For the past year Abenomics has gotten the “get out of a jail free” card because while the plunging yen was crushing Japanese purchasing power, and sending nominal regular wages ever lower, at least the stock market was higher so (some of the) locals could delude themselves they are getting richer, if only on paper. However, following the most recent 10% correction in the Nikkei which may soon become an all out rout if the 101 level in the USDJPY doesn’t hold (and then 100, and so on), all Japan suddenly has left, is the shock of soaring food and energy prices, and the hangover of declining wages that refuse to drop droppoing. Case in point, last night the Japan labor ministry reported that monthly wages excluding overtime and bonus payments fell 0.2 percent in December from a year earlier to 241,525 yen on average per worker, a series of declines which has now stretched to 19 consecutive months.
The silver lining – overall wages rose 0.8 percent from a year earlier to 544,836 yen, helped by a 1.4 percent climb in winter bonuses and increased overtime pay. However, as Goldman ends, this bonus offset is set to end soon: “We think much of the increase in overtime pay—chiefly in the manufacturing sector—reflects companies accommodating rush demand ahead of the consumption tax hike, and we expect this trend to continue for the next few months. That said, we think overtime hours/wages could drop off sharply after the tax hike, exerting downward pressure on overall wages. We expect the wage boost from overtime pay to drop out from April, and we will be focusing on the extent to which spring wage negotiations are reflected in basic wages at the macro level, including SMEs and nonpermanent employees. ”
Furthermore, while bonuses benefit some, just like the rising stock market, most do not get any bonus benefits – in Japan basic wages accounts for around 80% of overall wages and has a big impact on consumer sentiment and future expected income.” Alas, terrified corporations now eyeing the Nikkei’s recent plunge will hardly do much if anything to jeopardize their botom line just as a market plunge may be imminent, leading to all sorts of unpredictable consequences for the country.
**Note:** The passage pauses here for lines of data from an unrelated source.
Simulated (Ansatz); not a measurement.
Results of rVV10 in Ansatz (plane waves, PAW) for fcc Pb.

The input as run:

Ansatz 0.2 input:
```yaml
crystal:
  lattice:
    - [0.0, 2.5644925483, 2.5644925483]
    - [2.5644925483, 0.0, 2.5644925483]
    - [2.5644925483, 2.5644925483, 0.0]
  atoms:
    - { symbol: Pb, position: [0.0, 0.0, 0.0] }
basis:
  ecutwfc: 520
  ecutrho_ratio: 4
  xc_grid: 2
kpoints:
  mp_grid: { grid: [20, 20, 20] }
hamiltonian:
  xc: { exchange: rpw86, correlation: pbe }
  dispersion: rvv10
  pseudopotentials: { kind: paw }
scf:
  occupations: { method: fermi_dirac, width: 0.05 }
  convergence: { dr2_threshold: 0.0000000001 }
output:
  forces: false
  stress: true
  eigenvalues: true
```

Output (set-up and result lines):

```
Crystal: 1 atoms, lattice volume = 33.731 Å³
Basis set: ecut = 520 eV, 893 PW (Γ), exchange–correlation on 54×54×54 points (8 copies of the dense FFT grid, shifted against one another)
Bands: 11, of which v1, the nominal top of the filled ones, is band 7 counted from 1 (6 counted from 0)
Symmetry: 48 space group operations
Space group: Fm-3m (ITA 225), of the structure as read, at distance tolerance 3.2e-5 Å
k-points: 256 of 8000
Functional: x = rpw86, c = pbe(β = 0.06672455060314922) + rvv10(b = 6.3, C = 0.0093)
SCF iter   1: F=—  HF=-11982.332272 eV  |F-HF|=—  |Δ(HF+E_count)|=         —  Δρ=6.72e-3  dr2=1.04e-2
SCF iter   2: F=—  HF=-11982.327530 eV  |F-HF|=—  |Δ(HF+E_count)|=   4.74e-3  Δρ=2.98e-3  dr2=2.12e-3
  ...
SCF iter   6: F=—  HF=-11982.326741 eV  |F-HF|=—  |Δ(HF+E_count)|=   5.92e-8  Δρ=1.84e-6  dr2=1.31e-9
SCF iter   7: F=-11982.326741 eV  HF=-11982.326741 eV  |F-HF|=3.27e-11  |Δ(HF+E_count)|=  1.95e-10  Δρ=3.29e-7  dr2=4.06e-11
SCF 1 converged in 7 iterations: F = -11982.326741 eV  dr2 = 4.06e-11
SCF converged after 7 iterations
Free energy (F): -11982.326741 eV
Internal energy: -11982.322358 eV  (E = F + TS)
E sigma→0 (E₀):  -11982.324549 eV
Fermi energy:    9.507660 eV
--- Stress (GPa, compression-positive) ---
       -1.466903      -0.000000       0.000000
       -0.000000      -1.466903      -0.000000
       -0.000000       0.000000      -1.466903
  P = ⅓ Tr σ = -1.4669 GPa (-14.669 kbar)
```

Some more perspectives from Bloomberg:
Japan’s base wages adjusted for inflation last year matched a 16-year low in 2009 when the world was gripped by recession, posing a risk to consumer spending as the nation girds for a higher consumption tax.
Pay excluding bonuses and overtime payments dropped to 98.9 in 2013 on a labor ministry index released today that takes price changes into account, equaling the level four years earlier. The gauge is based at 100 in 2010 in data back to 1990.
Prime Minister Shinzo Abe is calling on firms to boost wages to sustain a reflationary effort so far driven by stimulus and the yen’s 18 percent drop against the dollar last year. Amid a backdrop of market turbulence, business and union leaders met today to start annual pay talks — due to end in March, a month before a 3-percentage-point increase in the sales levy.
Nobuaki Koga, head of Rengo, or the Japanese Trade Union Confederation, said last month it would seek overall base-salary increases of more than 1 percent in spring labor negotiations, and 2 percent for workers at small- and medium-sized companies and non-regular workers.
“Base salaries may not rise as much as Rengo has requested” as executives may not be confident enough of Japan’s economic recovery to raise wages, said Yoshiyuki Suimon, an economist at Nomura Securities Co. in Tokyo.
Inflation will accelerate five times faster than wage gains in the year starting April, according to Bloomberg News surveys. Higher prices, coupled with the sales-tax rise, threaten to erode household spending power.
Having injected monetary and fiscal stimulus into the economy, Abe’s next challenge is make advances in stripping away regulations to encourage business investment.
“Wages might rise a little bit this year, but it won’t be sustainable unless the government pushes through policies to improve productivity,” said Koya Miyamae, a Tokyo-based economist at SMBC Nikko Securities Inc. “It’s easy to boost prices, but it’s much more difficult to have companies raise wages.”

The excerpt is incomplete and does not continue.